How Families Can Make Every Drop Count
2008 Leaves Kern County High and Dry
It's a resource we all take for granted, assuming it will always be there ready and waiting for us to use when we need to boil the pot of spaghetti or bathe the kids. Water is something we think too little of when it comes to usage, and a resource we can't do without.
But as anyone who's lived in Kern County (or anywhere else in California, for that matter) there are some years Mother Nature sometimes leaves us high and dry. And with rainfall now 75% of average, 2008 is definitely one of those years.
"California has been facing ex- tremely dry conditions, with April 2008 being recorded as the driest April on record," explains Jim Beck, General Manager, Kern County Water Agency. "Additionally, recent federal court rulings aimed at protecting the smelt and salmon in the Sacramento-San Joaquin Delta is also impacting water deliveries."
According to California Water Awareness Campaign website, families can help get our state through this dry spell by making a few changes in water usage at home - and save money to boot. For example, you can save between 750 and 1,500 gallons per month by only watering your lawn when it really needs it (usually every three days in the summer and every five days in the winter). Here's how to tell when the lawn really needs watering: step on the grass and if it springs back when you lift your foot, skip that day in the watering cycle. Here are ten more ways to save water and money:
|The average single-family home uses at least 30 percent of their water outdoors for irrigation, according to the Environmental Protection Agency, and more than 50 percent of landscape water is wasted due to runoff or evaporation.|
1. Save 20 gallon a day by fixing those leaky faucets and plumbing joints.
2. Save 150 gallons per car by using a bucket of water and a quick hose rinse when you've finished lathering up your car instead of running the hose while you're washing.
3. Save 500 to 800 gallons a month by installing water-saving or low-flow shower heads.
4. Save 300 to 800 gallons a month by running only full loads in dishwashers or washing machines.
5. Save up to 700 gallons a month by taking a shorter shower. Cutting off a minute or two can really save water.
6. Save even more by installing low-flow shower heads that are sold at most home improvement stores.
7. Save more than 600 gallons a month by cleaning driveways and sidewalks with a broom instead of hosing them off.
8. Save 400-600 gallons a month by not using your toilet as a wastebasket or ashtray.
9. Save 200-300 gallons a month by capturing the water as you wait for hot water to come down the pipes. Use this to water plants in your house or garden.
10. Save 500 gallons a month by adjusting your sprinklers so that the water lands on the lawn or garden and not the sidewalks, driveway or gutter.

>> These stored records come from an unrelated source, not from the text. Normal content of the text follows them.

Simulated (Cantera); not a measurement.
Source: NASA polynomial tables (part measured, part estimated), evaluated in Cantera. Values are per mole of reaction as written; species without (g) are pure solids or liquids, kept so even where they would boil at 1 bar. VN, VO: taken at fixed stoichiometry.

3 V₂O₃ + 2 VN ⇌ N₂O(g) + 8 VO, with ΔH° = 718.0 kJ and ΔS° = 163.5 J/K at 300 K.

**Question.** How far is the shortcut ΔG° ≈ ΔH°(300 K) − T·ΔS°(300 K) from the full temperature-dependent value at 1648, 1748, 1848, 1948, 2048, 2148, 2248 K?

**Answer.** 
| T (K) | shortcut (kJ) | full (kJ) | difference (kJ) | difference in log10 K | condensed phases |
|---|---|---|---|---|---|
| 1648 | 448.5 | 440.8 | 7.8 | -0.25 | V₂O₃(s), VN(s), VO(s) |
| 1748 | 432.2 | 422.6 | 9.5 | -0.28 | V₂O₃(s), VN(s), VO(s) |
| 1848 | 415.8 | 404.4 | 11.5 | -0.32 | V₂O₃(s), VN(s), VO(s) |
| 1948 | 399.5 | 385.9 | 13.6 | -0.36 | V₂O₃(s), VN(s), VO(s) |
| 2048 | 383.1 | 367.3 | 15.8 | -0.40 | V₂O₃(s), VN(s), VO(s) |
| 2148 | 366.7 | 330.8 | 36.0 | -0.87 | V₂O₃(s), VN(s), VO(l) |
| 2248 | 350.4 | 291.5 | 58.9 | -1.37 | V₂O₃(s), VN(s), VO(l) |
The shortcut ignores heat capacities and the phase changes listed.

But if you're looking for some real ways to cut down on water usage and save money, step outside. The average single-family home uses at least 30 percent of their water outdoors for irrigation, according to the Environmental Protection Agency, and more than 50 percent of landscape water is wasted due to runoff or evaporation.
So you can see how even small changes in water usage can mean big savings. And if every family does even just one of these things each day the savings will add up quickly, making every drop count.